What I think he was saying is that as the sight rises, the angle from the front sight to the apature's hole becomes more and more of an oblique angle...reiar sight rises straignt up, so you have to look thorugh the tiny hole at an angle to see the front sight.
Is possible, with that particular sight, that you are getting interfearnece from the deep recess to the hole. Apature has a long screw shank that goes into the staff...it's pretty small diameter...and it's possible that the angle from the tiny hole to the fornt sight is partly blocked by the end of that long recess. It's like looking through a long tube at an angle...eventually you'll get to an angle that just lets you see the inside of the tube (tube being the long shank of the apature disc). Making the recess shorter (but still giving full thread engagment) might clear the path.
Would guess that the rear sight may not be mounted quite right (or the detent is placed so that it does raise the staff at a true 90degree angle to the barrel)....if mounted with a bit of backwards slant, you'd get the abvoe blockage problem earlier in the staff's elevation. Could check for ture 90degrees with a ture right angle when detented.

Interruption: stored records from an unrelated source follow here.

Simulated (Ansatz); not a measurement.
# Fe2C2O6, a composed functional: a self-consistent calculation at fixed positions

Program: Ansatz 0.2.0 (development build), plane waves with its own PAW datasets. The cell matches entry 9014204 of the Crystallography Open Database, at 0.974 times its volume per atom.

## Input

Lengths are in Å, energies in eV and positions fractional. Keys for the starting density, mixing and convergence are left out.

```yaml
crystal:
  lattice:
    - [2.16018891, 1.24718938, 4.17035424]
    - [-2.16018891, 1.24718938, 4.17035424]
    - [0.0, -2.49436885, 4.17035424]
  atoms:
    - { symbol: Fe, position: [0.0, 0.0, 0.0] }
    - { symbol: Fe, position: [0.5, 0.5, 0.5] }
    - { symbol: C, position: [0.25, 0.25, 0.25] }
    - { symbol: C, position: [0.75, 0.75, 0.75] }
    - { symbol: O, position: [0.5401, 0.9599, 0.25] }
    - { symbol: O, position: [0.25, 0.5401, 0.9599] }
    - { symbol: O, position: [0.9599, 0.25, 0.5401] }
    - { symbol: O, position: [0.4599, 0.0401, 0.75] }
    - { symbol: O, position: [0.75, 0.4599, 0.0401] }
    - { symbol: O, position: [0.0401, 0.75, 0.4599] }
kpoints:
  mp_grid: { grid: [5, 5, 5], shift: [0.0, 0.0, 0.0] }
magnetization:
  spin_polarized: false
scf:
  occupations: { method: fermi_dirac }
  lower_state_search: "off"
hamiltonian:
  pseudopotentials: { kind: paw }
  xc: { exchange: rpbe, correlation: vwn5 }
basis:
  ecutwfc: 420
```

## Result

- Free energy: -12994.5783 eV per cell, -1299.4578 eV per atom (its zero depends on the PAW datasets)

If I remeber that sight right, there is a flat spring with a crease in it in the base of that sight...the crease acting as the detent. Can try dissassembly and flipping that flat spring around...which will change the angle of detent. MAy make it worse, may make it better, but it doesn't require any modifications to try it.
Ahve ground that flat spring's end, making it loose in it's seat, and found the true 90 degree stance for some odd ball rifles...once found, have to make a filler (welding prefered) in the spring's recess so it's not loose, butsets that flat spring to detent at the right spot.
Another way is to shim the mount until you get that 90degree stance..this is easier, can be fillded with with differnt thicknesses, and can be made pretty unobtrusive if you try.
OR
Filing the base to a new angle...which sounds easy, but getitng it countoured to match the seating spot is a lot harder than it seems.